I saw a tweet the other day that told me about Elmore Leonard’s 10 rules for writing.  I thought I’d talk about that because I’m running out of steam for the current story and still want to write.   So this is it.   I’m not trying to give advice, these are just my thoughts about these rules.  In the words of Bender Bending Rodriguez “I never wanted to hurt anyone, or help anyone.” 

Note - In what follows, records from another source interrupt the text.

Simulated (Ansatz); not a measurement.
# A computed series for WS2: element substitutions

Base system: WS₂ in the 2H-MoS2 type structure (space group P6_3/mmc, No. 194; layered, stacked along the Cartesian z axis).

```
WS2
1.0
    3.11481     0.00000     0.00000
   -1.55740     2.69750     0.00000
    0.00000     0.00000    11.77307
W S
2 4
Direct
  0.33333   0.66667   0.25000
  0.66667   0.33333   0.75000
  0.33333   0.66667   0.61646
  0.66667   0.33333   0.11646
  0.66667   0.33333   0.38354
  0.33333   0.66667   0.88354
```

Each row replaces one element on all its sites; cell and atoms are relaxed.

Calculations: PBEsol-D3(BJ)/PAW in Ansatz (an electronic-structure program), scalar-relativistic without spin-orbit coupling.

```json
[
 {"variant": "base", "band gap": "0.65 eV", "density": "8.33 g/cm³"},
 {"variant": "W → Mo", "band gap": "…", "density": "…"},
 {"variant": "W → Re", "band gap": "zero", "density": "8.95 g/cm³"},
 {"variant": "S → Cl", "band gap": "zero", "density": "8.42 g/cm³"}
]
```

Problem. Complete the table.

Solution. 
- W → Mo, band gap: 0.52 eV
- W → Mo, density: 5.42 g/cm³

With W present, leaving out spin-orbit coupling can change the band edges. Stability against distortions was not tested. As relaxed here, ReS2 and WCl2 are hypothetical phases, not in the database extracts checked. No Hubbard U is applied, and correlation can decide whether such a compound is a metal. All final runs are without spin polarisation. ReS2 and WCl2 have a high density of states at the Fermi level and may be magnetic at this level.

Never open a book with weather 

That does seem kind of hackey.  It was a dark and stormy night.  I wonder where that came from.  Apparently it’s from an old book called Paul Clifford.  I should read it, that would give me all kinds of snooty book cred. 

Avoid prologues. 

I can’t explain why exactly but I also find prologues annoying.  Probably for the same reason I don’t like the “three weeks earlier” storytelling device.   

Never use a verb other than “said” to carry dialogue. 

This probably relates to the secret eleventh rule, it makes you sound “writery”.  

Never use an adverb to modify the verb “said”…he admonished gravely. 

This one I find interesting.  These rules are part of a whole book on how you should write stuff.  I wonder if there’s more explanation.  I’ve be curious to know more about this one.  I do it ALL the time in my super awesome writing.  

Keep your exclamation points under control. You are allowed no more than two or three per 100,000 words of prose. 

Sure 

Never use the words “suddenly” or “all hell broke loose.” 

I’m interested in this one also.  I suppose the idea is that most things just happen, it’s not really sudden? “Suddenly” this thing happened.  Or did it just happen?  What made it sudden?  This one is amusing because people say this IRL not infrequently.  “There I was at the bank and suddenly all hell broke loose!”  I write reality sir.

Use regional dialect, patois, sparingly. 

No problem here, I don’t really know any.  I wonder if this is because you don’t want to annoy people who don’t understand that dialect or for a more writery reason like it’s dumb.   

Avoid detailed descriptions of characters. 

Heck yeah buddy, I don’t describe shit!  I’m terrible at describing things.  

Don’t go into great detail describing places and things. 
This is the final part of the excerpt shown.